What Happens After the College Receives a Report about a dietitian

What happens AFTER the COLLEGE receives A report about a Dietitian


The College ensures that investigation processes and outcomes are fair, consistent, and unbiased. Although there are no timelines required by law for the consideration of a report, the College aims to complete investigations and issue decisions within a reasonable timeframe.

Preliminary Inquiries

The College’s Registrar & Executive Director (ED) makes preliminary inquiries on every report received about a dietitian, which may include asking the dietitian to provide an initial response. If there are reasonable grounds to believe the dietitian has committed an act of professional misconduct or is incompetent, the Registrar & ED will then ask the Inquiries, Complaints and Reports Committee (ICRC) to appoint an investigator.

The College does not require it, but dietitians may seek independent legal counsel at their own expense to address the report, if they choose. Malpractice insurance may cover this, and dietitians should consider discussing the matter with their insurance carrier if they are interested in having legal counsel represent them. 

Investigation  of the report

The role of the ICRC is to investigate and make decisions on complaints and reports. The ICRC investigation is a neutral, objective fact-finding process. The ICRC is composed of members of the public and dietitians. College staff are not ICRC members and are not involved in ICRC decisions.

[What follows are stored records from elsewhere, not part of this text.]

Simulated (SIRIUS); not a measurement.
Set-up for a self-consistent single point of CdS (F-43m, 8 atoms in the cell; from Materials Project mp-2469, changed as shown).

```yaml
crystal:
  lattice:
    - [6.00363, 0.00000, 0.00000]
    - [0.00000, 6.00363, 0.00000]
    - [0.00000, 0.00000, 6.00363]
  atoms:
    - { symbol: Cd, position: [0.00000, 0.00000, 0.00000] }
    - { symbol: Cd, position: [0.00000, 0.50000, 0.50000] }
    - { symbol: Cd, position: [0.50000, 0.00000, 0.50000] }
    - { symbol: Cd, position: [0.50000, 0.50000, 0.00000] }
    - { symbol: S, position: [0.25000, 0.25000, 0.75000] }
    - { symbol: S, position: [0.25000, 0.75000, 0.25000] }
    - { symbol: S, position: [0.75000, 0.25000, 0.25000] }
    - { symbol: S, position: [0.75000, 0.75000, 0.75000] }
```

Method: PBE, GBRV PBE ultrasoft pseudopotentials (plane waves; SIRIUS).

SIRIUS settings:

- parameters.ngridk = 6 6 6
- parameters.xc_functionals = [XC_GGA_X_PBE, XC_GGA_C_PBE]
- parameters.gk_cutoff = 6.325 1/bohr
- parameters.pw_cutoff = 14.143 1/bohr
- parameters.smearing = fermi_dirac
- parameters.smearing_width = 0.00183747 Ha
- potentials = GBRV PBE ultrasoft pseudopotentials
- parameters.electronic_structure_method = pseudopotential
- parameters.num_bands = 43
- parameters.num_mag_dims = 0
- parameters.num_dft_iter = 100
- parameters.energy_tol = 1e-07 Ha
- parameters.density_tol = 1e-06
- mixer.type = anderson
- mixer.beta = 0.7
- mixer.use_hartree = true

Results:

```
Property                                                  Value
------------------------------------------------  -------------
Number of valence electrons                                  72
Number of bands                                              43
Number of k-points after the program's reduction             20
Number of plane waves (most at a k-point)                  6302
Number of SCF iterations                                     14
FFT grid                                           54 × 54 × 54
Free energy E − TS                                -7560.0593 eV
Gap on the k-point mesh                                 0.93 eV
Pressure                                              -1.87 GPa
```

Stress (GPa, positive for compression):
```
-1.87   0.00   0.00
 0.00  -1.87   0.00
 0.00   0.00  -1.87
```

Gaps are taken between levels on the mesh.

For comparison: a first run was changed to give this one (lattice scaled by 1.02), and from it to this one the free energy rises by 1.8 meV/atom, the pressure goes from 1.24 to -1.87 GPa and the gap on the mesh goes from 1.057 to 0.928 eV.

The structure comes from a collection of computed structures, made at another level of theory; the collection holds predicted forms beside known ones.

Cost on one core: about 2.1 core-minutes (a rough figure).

The timeline of the investigation depends on various factors, including the complexity of the reported concerns. The most important consideration is the level of risk a dietitian poses to the public.

Appointing an Investigator

If the ICRC initiates a formal investigation of the report after the Registrar & ED’s preliminary inquiries, the appointed investigator will contact the dietitian to explain the process and answer any questions. The investigator may also ask to interview the dietitian about the concerns described in the report. Dietitians are required to cooperate with any College investigation; failure to do so could be considered professional misconduct.

The investigator may also contact the person who filed the report to obtain further information, as well as any other individuals who may have relevant information or who could assist the ICRC in understanding the nature of the reported concerns. In some cases, some investigation may occur before the dietitian is notified of the report, such as when it may be necessary to preserve evidence.

Investigators have authorities under the Regulated Health Professions Act, 1991, and the Public Inquiries Act, 2009. These include attending a dietitian’s practice to examine evidence, copying or removing evidence as needed, and requiring third parties and witnesses to provide information. All information obtained during the investigation may be used as evidence in proceedings before the College.
Once the investigation is completed, the dietitian will receive a copy of the investigation report and have an opportunity to provide a final written response. The ICRC will then review the report and the dietitian’s response and issue its decision.

ICRC Decisions

Once the investigation is complete, the ICRC can make a decision to:

  • Take no further action if the dietitian’s conduct or actions meet reasonable and acceptable standards of practice, or if there is not enough information for the ICRC to take action.

  • Issue a written reminder or advice.

  • Require the dietitian to appear in person to receive an oral caution.

  • Direct the dietitian to complete a specified continuing education and remediation program (SCERP).

  • Refer the matter to the Discipline Committee for allegations of professional misconduct or incompetence.

  • Refer the dietitian to the Fitness to Practise Committee or to another ICRC panel to make inquiries into possible mental or physical health concerns that might interfere with the dietitian’s ability to practise safely.

Public Information

If the ICRC issues an oral caution, directs the dietitian to complete a SCERP, or refers the dietitian to the Discipline Committee, this information will be made available to the public on the Register of Dietitians, on the College's website. Unlike complaints, ICRC decisions about mandatory reports cannot be appealed to the Health Professions Appeal and Review Board.